Bermuda headquartered reinsurance company Everest Re has continued to demonstrate that its third-party capital backed, fully-collateralized reinsurance sidecar Mt. Logan Re is core to its business, growing the sidecar again in the last quarter to around $480m.

Everest Re has again increased its reinsurance premiums written in the last quarter, with its results beating analysts expectations. The latest quarterly report shows worldwide reinsurance premiums, which includes the firms Mt. Logan Re sidecar business, are up by a huge 19.5% to $1.3 billion, with growth opportunities in U.S. property and specialty lines business as well as strategic opportunities in Latin America cited.

That is impressive growth in the current softening reinsurance market environment and Mt. Logan Re has again played its role with just over $50m of gross premiums written at the sidecar, resulting in a quarterly underwriting gain of over $28m at a very low combined ratio of just 26.4%.

This is the strongest quarter of results that Mt. Logan Re has reported, showing that as the third-party capital sidecar vehicle reaches scale the benefits to Everest Re’s overall business grow with it.

Mt. Logan Re allows Everest Re to sign larger lines, target business where the use of third-party capital is more efficient, provide fully-collateralized protection to cedents and effectively sign twice onto some reinsurance contracts, both with its balance sheet and the sidecars funds. This strategy is clearly being put to work in search of growth.

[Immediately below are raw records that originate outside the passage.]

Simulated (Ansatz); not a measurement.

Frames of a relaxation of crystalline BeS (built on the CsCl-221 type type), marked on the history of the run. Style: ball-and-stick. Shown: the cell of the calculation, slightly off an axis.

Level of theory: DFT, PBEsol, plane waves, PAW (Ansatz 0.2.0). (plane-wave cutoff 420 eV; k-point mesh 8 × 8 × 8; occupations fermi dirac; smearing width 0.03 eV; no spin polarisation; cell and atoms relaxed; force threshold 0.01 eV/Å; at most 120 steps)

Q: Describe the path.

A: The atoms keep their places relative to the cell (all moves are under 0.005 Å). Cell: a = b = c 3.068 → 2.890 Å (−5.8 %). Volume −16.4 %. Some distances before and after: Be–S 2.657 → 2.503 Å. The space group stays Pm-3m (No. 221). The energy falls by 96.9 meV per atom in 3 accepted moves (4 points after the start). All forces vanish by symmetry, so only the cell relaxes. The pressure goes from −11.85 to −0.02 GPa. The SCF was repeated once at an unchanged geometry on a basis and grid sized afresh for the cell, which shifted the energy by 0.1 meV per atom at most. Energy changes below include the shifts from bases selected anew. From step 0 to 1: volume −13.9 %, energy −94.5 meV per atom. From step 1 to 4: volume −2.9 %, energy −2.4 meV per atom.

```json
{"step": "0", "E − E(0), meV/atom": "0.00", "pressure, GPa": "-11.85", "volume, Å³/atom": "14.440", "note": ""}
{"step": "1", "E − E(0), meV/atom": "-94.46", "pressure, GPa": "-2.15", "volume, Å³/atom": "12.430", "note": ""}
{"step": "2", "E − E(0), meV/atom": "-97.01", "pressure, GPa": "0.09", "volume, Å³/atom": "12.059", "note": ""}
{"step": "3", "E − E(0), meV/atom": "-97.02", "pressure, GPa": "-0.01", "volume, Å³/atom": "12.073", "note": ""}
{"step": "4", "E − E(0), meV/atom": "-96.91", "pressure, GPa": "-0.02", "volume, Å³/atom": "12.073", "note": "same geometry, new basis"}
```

In the third-quarter results Everest Re reports that the non-controlling interest (so the capital contributed by third-party investors) in the Mt. Logan Re sidecar has increased once again in the third-quarter, now amounting to $404.411m at the 30th September.

Everest Re is believed to have approximately $75m of its own capital in Mt. Logan Re, which would bring sidecars total collateralized capacity to around the $480m mark. That’s also very close to Everest Re’s own stated goal of maintaining roughly an 85% third-party capital, 15% its own skin in the game, mix for the reinsurance sidecar to demonstrate to investors that it is ready to back the underwritten business Logan writes as well.

Mt. Logan Re has grown steadily since Everest Re launched the sidecar and that growth has continued through 2014. At the end of last year the sidecar stood at $370m in capacity, $314.5m of which was from third-party investors. Then by April of this year Mt. Logan Re was reported to be in excess of $400 million in assets managed and fully deployed. By the middle of the year, at the 30th June 2014, the non-controlling interest (so the capital contributed by third-party investors) in the Mt. Logan Re sidecar had jumped again to $375.908m, which put the sidecar around the $450m mark.

So in the third-quarter it looks like Mt. Logan Re grew again by approximately $30m, to the $404m of third-party capital plus Everest Re’s contribution, additional money which will have been put to work in underwriting some of the $50m of premiums written this quarter.

Year to date, Mt. Logan Re has underwritten gross premiums totaling $109.2m, resulting in an underwriting gain of just over $47m at a combined ratio of 42.2%. Profitable business it would seem.

With Everest Re greatly increasing the total reinsurance premiums underwritten at the firm, soundly beating analysts estimates at Q3 and also growing its sidecars business and capital, Q3 looks like a strong quarter for the firm.

The only negative we’ve seen from analysts is the firms core loss ratio being higher than expected, which may be a result of the rapid growth of premiums coming in resulting in a hit from some loss events which before may have been muted. This is a point to watch as we go through the next few quarters, as growing premiums written so strongly in the current market could be a sign of being a little less selective perhaps.

Keefe, Bruyette & Woods analysts said; “We believe that the y/y core combined ratio deterioration mostly reflects the fading “subsidy” that formerly robust property catastrophe reinsurance rates used to provide, which implies that the trend toward continued modest core combined ratio deterioration will continue.”

Everest Re has adopted a very different strategy to many other reinsurance firms, choosing to go for growth in the softening market as a way to boost returns. The Mt. Logan Re sidecar is clearly assisting in this goal of growing premiums written at the reinsurer. Time will tell, over the coming quarters results, whether the returns achieved with this aggressive, growth focused strategy will be commensurate with the risks Everest Re is underwriting.

Mt. Logan Re remains the largest reinsurance sidecar in the marketplace and the largest we have in our listing of collateralized reinsurance sidecars.